E.g. you might consider increasing search beam:
<idp_path>/idp -parse parser.par TEST_FILE=test.conll.ext \
OUT_FILE=test_res.conll.ext BEAM=50
Alternatively, you can set testing configuration in a separate configuration
file, e.g parser_test.par:
<idp_path>/idp -parse parser_test.par
The parser will report parsing accuracy (if test.conll.ext included gold
standard dependencies and relation labels). This score is computed internally
and without deprojectivization. If applied to blind file it will report testing
accuracy of 0.00%. Don't worry, just convert output and evaluate as explained
in the next section.
3. Converting results to CoNLL format and evaluation
=========================
a. Conversion
To convert the parser output you should use the script scripts/ext_to_conll
<idp_path>/scripts/ext2conll PROJECT_PATH test.conll parser_res.conll.ext \
parser_res.conll
- PROJECT_PATH
path to the parsing project (the same as before!)
- test.conll
Original test mCoNLL-08 file in utf-8 (as before processing with ./prepare_data or
./convert_to_conll_ext) - blind or with gold standard dependency/srl structure
- parser_res.conll.ext
Parser output on this file in mCoNLL-08.ext format
- parser_res.conll
Parser output converted to mCoNLL-08 format and deprojectivized will be produced
by the script. Additionally parser_res.conll.proj will contain the parser
output in CoNLL format echo but without deprojectivization.

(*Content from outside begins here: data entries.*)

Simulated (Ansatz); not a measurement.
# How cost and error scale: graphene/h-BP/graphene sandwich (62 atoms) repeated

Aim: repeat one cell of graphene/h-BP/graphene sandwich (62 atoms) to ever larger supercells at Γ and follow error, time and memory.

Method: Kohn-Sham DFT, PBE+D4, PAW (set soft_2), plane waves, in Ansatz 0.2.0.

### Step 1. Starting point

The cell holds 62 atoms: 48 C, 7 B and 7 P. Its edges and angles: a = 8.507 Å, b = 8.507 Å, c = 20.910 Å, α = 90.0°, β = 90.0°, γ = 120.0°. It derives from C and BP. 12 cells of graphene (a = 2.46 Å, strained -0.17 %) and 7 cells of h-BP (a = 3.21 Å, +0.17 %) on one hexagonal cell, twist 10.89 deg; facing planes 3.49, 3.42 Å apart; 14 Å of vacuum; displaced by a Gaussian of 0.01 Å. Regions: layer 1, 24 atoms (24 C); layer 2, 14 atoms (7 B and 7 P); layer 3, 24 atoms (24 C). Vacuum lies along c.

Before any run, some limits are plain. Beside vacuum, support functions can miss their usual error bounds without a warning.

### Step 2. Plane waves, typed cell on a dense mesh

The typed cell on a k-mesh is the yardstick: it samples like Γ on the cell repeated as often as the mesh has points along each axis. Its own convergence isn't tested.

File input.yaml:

#This script uses Python module validateFormat.py developed by CoNLL 2007 team
#to validate the output format (not any more???)
and Nivre et al projectivization software.
b. Evaluation
Use the standard eval08.pl (see its credits, license (?) and description at
http://depparse.uvt.nl/depparse-wiki/SharedTaskWebsite )
To get detailed evaluation results run:
<idp_path>/scripts/eval08.pl -g gold_std.conll -s parser_res.conll
gold_std.conll
gold standard for the testing set
parser_res.conll
parsing results produced by the parser converted to CoNLL format (see
previous step)